The Kno.e.sis Center at Wright State University is host to one of the largest Semantic Web working groups in the United States. Its most important task, according to Amit Sheth, LexisNexis Ohio Eminent Scholar and the Center’s Founder and Director, “Is doing world-class research and creating world-class innovators.
“The simplest way to describe what we do, is that we use semantics to empower a variety of things in Web 3.0: dealing with social data, traditional data, the web of things and cloud computing. For example, working on the interoperability of applications over the cloud using semantics — plus other interdisciplinary projects.”
One of Amit’s current projects is twitris, an online platform that analyses social media activity from a variety of perspectives.
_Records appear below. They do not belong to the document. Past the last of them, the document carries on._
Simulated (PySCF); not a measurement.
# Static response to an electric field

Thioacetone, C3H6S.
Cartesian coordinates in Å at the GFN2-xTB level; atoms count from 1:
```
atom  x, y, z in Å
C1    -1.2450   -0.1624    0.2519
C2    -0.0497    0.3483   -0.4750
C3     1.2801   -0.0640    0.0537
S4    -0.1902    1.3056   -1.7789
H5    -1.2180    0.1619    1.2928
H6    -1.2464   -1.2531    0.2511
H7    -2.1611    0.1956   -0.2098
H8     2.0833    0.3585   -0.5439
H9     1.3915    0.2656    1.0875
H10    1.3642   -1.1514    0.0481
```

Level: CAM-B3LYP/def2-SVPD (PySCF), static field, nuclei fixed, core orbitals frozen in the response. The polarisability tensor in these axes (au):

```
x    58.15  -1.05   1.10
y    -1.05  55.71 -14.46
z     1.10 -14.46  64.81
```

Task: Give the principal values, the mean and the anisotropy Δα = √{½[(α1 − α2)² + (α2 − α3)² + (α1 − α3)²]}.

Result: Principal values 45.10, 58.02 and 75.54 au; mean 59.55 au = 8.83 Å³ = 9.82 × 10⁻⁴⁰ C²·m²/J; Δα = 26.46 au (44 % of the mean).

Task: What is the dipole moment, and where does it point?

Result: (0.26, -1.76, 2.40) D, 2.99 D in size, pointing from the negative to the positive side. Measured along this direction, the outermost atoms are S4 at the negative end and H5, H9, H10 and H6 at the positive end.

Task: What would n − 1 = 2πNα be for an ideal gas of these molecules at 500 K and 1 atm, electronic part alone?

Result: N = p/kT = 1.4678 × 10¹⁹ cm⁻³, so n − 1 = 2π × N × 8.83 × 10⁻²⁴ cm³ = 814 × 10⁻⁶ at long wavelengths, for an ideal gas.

“Micro-blogs are short, informal. You can’t easily apply traditional processing techniques because they don’t have good structure. There is a lot of slang, there are a lot of new terms that come up, there is a lot of dynamism; changes in terms of topics. There are multiple perspectives.
“Analyzing this kind of text is challenging.”
The idea for twitris came to him as he watched a tragic series of events unfold on the social media channels. “On the 26th November, 2008 I was glued to the computer watching what was unfolding in Mumbai, India. That was the day when the terrorists struck. I noticed that the terrorists went from one place to another place, and then another place — there was a spatio-temporal thematic unfolding of the event.”
“On social media we were getting news ahead of the traditional media. We were getting stuff at a different level of granularity, at a different speed. We thought we should find a way to analyze the whole thing. Because you not only have just tweets, you have links to flickr and links to articles. People put up map information and diagrams. All these things act as pointers towards knowledge about a new event.
“So we started building this system for spatio-temporal thematic analysis. Later on, we stumbled across another dimension of analysis that we called people content network analysis. In many cases, with people such as journalists, politicians and students you can tell where they are coming from by their profile.”
At present the three subject areas that twitris is covering in extensive detail are Occupy Wall Street, the US elections and corruption in India. Twitris is able to provide answers to such questions as when you network, who is talking to who? How does information spread? How do you acquire audience? And how do you become an influencer on a particular topic?
According to Amit, “There is some very interesting analysis about Occupy Wall Street. What can we learn from each of these snapshots on different days on how the movement is changing? Is it involving more people? Are they able to convince the people? What is the role of academics? What say politicians? What say journalists? What’s happening in the particular discussion?”
This ability to not only analyze data but to also interact with it makes the capabilities of twitris very attractive to many potential users. Political organizations can keep better track of public sentiment, brand managers will be able to see how their products are performing. Anyone who needs to about or makes a living from predicting, measuring or just observing social trends could find this technology very useful.
The technology is currently available for commercialization and, “It is all semantic web technology. All the tweets get tagged and there massive amount of triples generated. There is a very healthy combination of text analysis and semantic web analysis that is going on behind the scenes. There is heavy use of RDF.
“Even though it all looks social media in the underlying semantic web technology plays a very critical role.”